Fifty years ago, California’s vision for higher education was captured in the California Master Plan. The promise was bold and revolutionary and set California apart: there would be a place in college for all who wanted it.
California became a global model and economic powerhouse. We were transformed.
The promise also sparked the very words that we hear chanted time and again at protests and rallies across the state-accessibility, affordability, quality and diversity. These principles have become fundamental to the missions of U. California, the California State U. and the California Community Colleges.
California families and students have come to expect education as a fundamental right. Today, this promise and rightful expectations are threatened.
Enrollment in all segments is being curtailed. Staff is being reduced and both staff and faculty are being furloughed. Our administrations are consolidating extensively running on barebones. We have seen unprecedented increases in tuition, increased class sizes, course reductions, and drastic cuts in student services.
The state has effectively abandoned the greatest public higher education systems in the world and lost sight of the vision and promise of the Master Plan.
In 2009-10 public higher education in California experienced funding cuts of $1.7 billion and 226,000 students are currently not funded by the state. Compared to 20 years ago, California’s public universities and colleges have roughly half as much state money to spend per student.
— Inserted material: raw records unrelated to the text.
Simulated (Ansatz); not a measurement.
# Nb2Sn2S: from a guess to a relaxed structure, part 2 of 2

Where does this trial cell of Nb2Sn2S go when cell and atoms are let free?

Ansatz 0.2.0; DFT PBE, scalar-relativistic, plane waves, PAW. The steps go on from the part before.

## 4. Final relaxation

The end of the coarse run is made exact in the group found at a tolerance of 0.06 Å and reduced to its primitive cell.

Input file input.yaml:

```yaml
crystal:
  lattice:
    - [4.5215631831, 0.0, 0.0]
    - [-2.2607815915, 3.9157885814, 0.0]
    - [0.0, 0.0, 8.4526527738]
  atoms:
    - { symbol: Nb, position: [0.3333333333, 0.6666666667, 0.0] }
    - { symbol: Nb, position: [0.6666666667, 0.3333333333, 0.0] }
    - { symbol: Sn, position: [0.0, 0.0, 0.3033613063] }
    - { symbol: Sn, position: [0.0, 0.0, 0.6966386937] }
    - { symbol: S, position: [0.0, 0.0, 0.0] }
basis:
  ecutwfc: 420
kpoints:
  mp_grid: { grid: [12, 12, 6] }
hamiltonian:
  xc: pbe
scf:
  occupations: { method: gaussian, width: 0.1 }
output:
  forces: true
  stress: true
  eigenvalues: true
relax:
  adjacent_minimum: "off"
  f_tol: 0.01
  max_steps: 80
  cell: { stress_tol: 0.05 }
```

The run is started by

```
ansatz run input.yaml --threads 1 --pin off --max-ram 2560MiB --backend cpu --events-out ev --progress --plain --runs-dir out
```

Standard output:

Our priorities are misaligned. California spends 45 percent more on prisons than universities. While providing for public safety is important, it is not our prisons that have made California what it is today. It is the knowledge, innovation, technology, and research produced by the greatest minds in the world fostered by California colleges and universities.
Our elected officials and voters must be reminded that education is an investment and an engine for economic and social mobility. Our schools have the capacity to foster scientific and humanitarian research as well as to promote service to the state and country. In order for the state to remain competitive, it must reinvest in education.
We must not abandon the promise of the Master Plan. It is time for the state to reaffirm its own role in the Master Plan by restoring state support. Public education demands a new approach to public investment and a drastic paradigm shift in government financing.
Although seemingly broken, the promise can and must be repaired but it must also be enhanced and realize the significant change California has seen since 1960.
Today, it is necessary to focus our efforts on an ever-changing and increasingly diverse state. We are no longer serving families from college-going legacies and mostly middle-class backgrounds. More and more first-generation and economically disadvantaged students are entering our universities and colleges.
The Master Plan must respond to this diversity and ensure that our schools resemble the demographics of our state and continue to commit to providing affordable higher education to all.
The plan must also affirm higher education’s role in ensuring that all students have the preparation necessary to succeed. We must alter the sharp distinction between higher education and K-12 as was assumed in the Master Plan of 1960. With drastic disparities in educational opportunities for our youth, colleges and universities must strengthen relationship with local school districts across the state and see their challenge as our own.
At this time in our history, it is critical to reaffirm our commitment to the promise that was made by our leaders 50 years ago-a promise that all Californians have come and should continue to expect.
On this, the 50th anniversary of the Master Plan for Higher Education, leaders and representatives from all three segments will be reaffirming our commitment to these promises by joining efforts in an advocacy day in Sacramento. We must ask our elected officials to do the same. As our systems will advocate, we must “put our money were our greatest minds will be-next year and the next 50 years.”